9. Severability. If any one or more of the provisions of this Agreement shall be determined to be invalid, illegal or unenforceable in any respect for any reason, the validity, legality and enforceability of any such provision in every other respect and of the remaining provisions of this Agreement shall not in any way be impaired.
10. Benefits and Burdens. This Agreement is binding upon, and inures to the benefit of, the parties hereto and their respective estates, executors, administrators, legatees, heirs, personal and legal representatives, successors and permitted assigns.
11. Change; Waiver. No change or modification of this Agreement shall be valid unless the same is in writing and signed by the parties. No waiver of any provision of this Agreement shall be valid unless in writing and signed by the party waiving his rights. The failure of either party at any time to insist upon, or any delay by either party at any time to insist upon, strict performance of any condition, promise, agreement or understanding set forth herein shall not be construed as a waiver or relinquishment of the right to insist upon strict performance of the same condition, promise, agreement or understanding at a future time.
12. Dispute Resolution. Any party shall have the right to submit any Arbitrable Controversy (hereafter defined) to arbitration, and any such Arbitrable Controversy shall be settled by arbitration, in the State of New York in accordance with the Rules of the American Arbitration Association by 3 arbitrators selected from the panels of arbitrators of the American Arbitration Association. The parties consent to the jurisdiction of the Supreme Court of the State of New York and agree that judgment upon any award rendered by the arbitrators may be entered in the Supreme Court of the State of New York or any other court having jurisdiction thereof. “Arbitrable Controversy” means any controversy or claim not involving more than $1,000,000 in the aggregate or any remedy other than monetary damages arising out of or relating to this Agreement or the breach thereof, which, at the time of service of the notice of intention to arbitrate or the demand for arbitration, is not involved in an action pending in any Federal, state or local court.
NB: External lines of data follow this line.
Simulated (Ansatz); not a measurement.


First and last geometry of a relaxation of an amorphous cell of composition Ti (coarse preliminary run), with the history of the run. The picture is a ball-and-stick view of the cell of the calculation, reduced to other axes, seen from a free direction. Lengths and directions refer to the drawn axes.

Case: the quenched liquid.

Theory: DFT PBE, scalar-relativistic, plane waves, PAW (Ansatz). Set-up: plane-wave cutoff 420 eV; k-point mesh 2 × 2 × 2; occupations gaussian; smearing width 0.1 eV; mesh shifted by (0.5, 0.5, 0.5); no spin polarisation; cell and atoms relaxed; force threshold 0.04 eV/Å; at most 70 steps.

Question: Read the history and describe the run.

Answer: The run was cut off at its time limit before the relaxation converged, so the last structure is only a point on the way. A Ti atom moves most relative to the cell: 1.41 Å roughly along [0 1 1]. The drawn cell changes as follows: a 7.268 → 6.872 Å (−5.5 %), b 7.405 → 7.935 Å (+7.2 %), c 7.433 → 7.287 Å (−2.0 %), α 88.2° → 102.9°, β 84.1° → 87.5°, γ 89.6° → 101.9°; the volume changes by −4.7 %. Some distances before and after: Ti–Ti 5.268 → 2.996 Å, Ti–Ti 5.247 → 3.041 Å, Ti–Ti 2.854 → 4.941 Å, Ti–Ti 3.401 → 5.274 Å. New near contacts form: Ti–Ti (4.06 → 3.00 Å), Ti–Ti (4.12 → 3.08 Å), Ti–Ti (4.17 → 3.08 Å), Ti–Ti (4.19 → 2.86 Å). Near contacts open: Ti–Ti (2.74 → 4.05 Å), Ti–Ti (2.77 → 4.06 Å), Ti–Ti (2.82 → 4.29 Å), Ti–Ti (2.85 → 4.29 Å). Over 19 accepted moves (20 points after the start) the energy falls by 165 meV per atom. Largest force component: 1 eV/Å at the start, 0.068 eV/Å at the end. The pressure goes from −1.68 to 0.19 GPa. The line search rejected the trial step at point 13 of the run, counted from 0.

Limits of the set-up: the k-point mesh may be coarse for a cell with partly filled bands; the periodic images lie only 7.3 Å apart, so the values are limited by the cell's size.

13. Entire Agreement. This Agreement constitutes the entire understanding and agreement of the parties with respect to the subject matter hereof and supersedes all prior or contemporaneous oral or written proposals or agreements relating thereto, all of which are merged herein.
14. Counterparts. This Agreement may be executed by facsimile signature and in counterparts, each of which shall be deemed an original, but all of which together shall constitute one and the same instrument.